Note Regarding Use of Non-GAAP Financial Measures:

This press release includes the non-GAAP financial measure of diluted earnings per share, excluding the goodwill impairment charge described elsewhere in this release ("EPS with Impairment Exclusion"). This EPS with Impairment Exclusion is intended to provide additional information only and does not have any standard meaning prescribed by generally accepted accounting principles in the U.S. We believe EPS with Impairment Exclusion is useful to our management and investors, analysts and other external users of our financial statements in evaluating our operating performance from period to period by removing the impact of a goodwill impairment charge that management believes does not directly reflect our core operations. To reconcile diluted earnings per share to EPS with Impairment Exclusion, start with our estimated range for diluted loss per share of ($1.93) to ($1.50) and exclude the per share impact of the goodwill impairment discussed in this press release, estimated to be between $2.03 to $1.62, which results in estimated EPS with Impairment Exclusion of $0.10 to $0.12.
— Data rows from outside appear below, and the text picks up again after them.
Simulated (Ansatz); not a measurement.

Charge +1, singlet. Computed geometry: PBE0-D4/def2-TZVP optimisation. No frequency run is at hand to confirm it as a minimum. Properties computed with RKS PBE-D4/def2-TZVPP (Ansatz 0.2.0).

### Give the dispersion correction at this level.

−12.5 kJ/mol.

Our management recognizes that using EPS with Impairment Exclusion as a performance measure has inherent limitations as compared to diluted loss per share, as this non-GAAP financial measure excludes a goodwill impairment charge that may be meaningful to investors. Accordingly, EPS with Impairment Exclusion should not be considered in isolation and does not purport to be an alternative to diluted earnings per share as a measure of our operating performance.